Gucci Timeline


Workshop Florence, 1940’s. Credit: Courtesy of Gucci

1921 – Guccio Gucci opened a leather goods company and small luggage store in his native Florence. Though his vision for the brand was inspired by London and the refined aesthetic of English nobility he had witnessed while working in the Savoy Hotel, his goal on returning to Italy was to ally this classy sensibility with the unique skills of his native Italy. Specifically, with the master craftsmanship of local Tuscan artisans.

1930’s – Guccio Gucci started making luggage/suitcases in his workshop in Florence. Within a few years, the label enjoyed such success that the sophisticated international clientele on vacation in Florence thronged to Gucci’s bottega, seeking the equestrian-inspired collection of bags, trunks, gloves, shoes and belts. Many of Guccio’s Italian clients were local horse-riding aristocrats, and their demand for riding gear led Gucci to develop its unique Horse bit icon - an enduring symbol of the fashion house and its increasingly innovative design aesthetic.

In the same decade, Guccio Gucci later created the print which is known as “Diamante’ and is now an icon of the company.

In 1937, he opened the first store on Rome’s Via Condotti.


Craftsmen, Gucci Florence Workshop, 1940’s. Credit: Courtesy of Gucci

1940’s - Faced with a shortage of foreign supplies during the difficult years of Fascist dictatorship in Italy, Gucci began experimenting with atypical luxury materials, like hemp, linen and jute. One of its artisans’ most subtle innovations was burnishing cane to create the handle of the new Bamboo Bag, whose curvy side was inspired by a saddle’s shape. An ingenious example of “necessity as the mother of invention”, the bamboo became the first of Gucci's many iconic products. A favorite of royalty and celebrities alike, the bag with burnished handle remains a huge favorite today.
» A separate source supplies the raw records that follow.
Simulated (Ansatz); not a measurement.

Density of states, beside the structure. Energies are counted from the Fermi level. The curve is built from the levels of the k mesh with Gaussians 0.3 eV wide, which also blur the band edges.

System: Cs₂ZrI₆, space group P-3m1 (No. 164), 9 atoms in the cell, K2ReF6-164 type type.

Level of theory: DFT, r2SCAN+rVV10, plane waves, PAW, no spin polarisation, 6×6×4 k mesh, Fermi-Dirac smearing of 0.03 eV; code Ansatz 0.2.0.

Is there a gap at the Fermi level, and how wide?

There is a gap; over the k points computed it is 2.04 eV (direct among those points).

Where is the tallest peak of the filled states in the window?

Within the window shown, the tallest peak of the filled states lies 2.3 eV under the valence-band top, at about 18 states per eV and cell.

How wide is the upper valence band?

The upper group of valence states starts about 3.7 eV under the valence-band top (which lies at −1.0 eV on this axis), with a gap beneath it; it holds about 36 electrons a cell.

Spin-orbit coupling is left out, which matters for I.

Aldo Gucci, Gucci Rome Store, 1950’s. Credit: Courtesy of Gucci

1950’s – During the Fifties, Gucci again found equestrian inspiration with its trademark green-red-green web stripe, derived from a traditional saddle girth. Later in the decade, the iconic Gucci loafer with a horse bit was created. Guccio also designed the Gucci Crest as a way of branding the product. Both the horse bit and the green-red-green web became an instant success and an instantly recognizable hallmark of the brand. Opening stores in Milan and New York, Gucci started to build its global presence as a symbol of modern luxury.

With the passing of Guccio Gucci in 1953, his sons Aldo, Vasco, Ugo and Rodolfo took over the business.


Clark Cable and Aldo Gucci, Gucci Rome Store, 1950's. Credit Courtesy of Gucci

1960’s - Gucci products quickly became renowned for their timeless design and were cherished by iconic movie stars and figures of elegance in the Jet Set era. Jackie Kennedy carried the Gucci shoulder bag, which is known today as the Jackie O. Liz Taylor, Peter Sellers and Samuel Beckett sported the unstructured, unisex Hobo Bag. Gucci’s classic moccasin with Horse bit hardware became part of the permanent collection at the Costume Institute, Metropolitan Museum of Art in New York.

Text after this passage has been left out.